I found this book extremely interesting. Sycamore takes a journalistic approach to uncover her relationship with her grandmother and how her grandmothers past, notably growing up in amidst segregation shaped her grandmothers relationships. Not only did I appreciate the approach, but I finished this book with a deeper understanding of our environment and how racially discriminatory housing policy has shaped cities across the country. This history, in combination of a review of her grandmother’s art forms a narrative about how our environment shapes our relationships.
Touching the Art by Mattilda Bernstein Sycamore is a memoir, biography, and exploration. Sycamore, a genderqueer writer, learned how to make art from her grandmother, a contemporary artist in Baltimore. And yet, once Mattilda grew up, to her disappointment, her queerness and her open confrontation of her father, who abused her at a young age, came between them, obscuring them from one another. Now, after the grandmother's death, Mattilda tries to do what her grandmother taught her, and make art by not just looking, but looking ever-closer, digging in. She writes about her grandmother's life and art, tries to unpack her grandmother's psyche, and tries to access a closure that she's not sure is possible.
Sycamore's writing is vivid and evocative, and I felt pulled into the scenes she described, felt like I too grew to know her grandmother in all her complexity. Some of the work Sycamore did about Baltimore the city, certain museums, could feel like tangents. At other times, things repeated, or felt somewhat circular. But that's because Sycamore is circling around something she can never truly access: the mind of a woman she knew intimately but could never fully understand. Every once in a while, the writing could become a little confusing grammatically, as if it was written down as notes or stream-of-consciousness, which was distracting. But overall this was an emotional, deep story of a person trying to find their place in the world, from family history to the artist legacy that helped raise them.
Content warnings for incest, sexual assault, homophobia/transphobia, racism, disordered eating.
I didn't think I would like this book when I started to read. It was a good book after all. A great memoir of her grandmother with insight of what was happening during her grandmother's surroundings. I'm sure her grandmother would be very proud of her granddaughter.

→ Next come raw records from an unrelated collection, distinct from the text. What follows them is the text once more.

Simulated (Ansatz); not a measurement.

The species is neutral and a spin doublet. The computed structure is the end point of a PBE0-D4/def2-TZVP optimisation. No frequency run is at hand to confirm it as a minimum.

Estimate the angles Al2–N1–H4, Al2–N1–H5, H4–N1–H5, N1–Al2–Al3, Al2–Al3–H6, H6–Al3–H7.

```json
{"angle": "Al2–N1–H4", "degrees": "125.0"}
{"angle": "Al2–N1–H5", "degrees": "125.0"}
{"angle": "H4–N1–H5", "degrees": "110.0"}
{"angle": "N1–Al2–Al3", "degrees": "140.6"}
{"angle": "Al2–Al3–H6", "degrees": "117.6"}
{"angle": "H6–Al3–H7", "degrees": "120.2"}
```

best thing i have read this year, it’s like it was made for me. art, queers, baltimore, difficult family dynamics, understanding the racist origins of our cities. i will recommend to everyone. ty, mattilda for writing this.
always happy to read a new book by mattilda bernstein sycamore (although I am a bit late the game on this) - her books are so full of emotion and insight and I seek them out (or reread) when I'm needing a certain kind of queer kinship that I always find in her writing.
So wide ranging, but the connection of art to family, history, friendship, culture, urban planning, social movements, gentrification, queer identities is really considered here. Mattilda does her research!
Not an easy read but unique in how the threads of other artists are used to experience her Grandmother's paintings. I was drawn to this book because Johanna Hedva referenced it in their essay collection.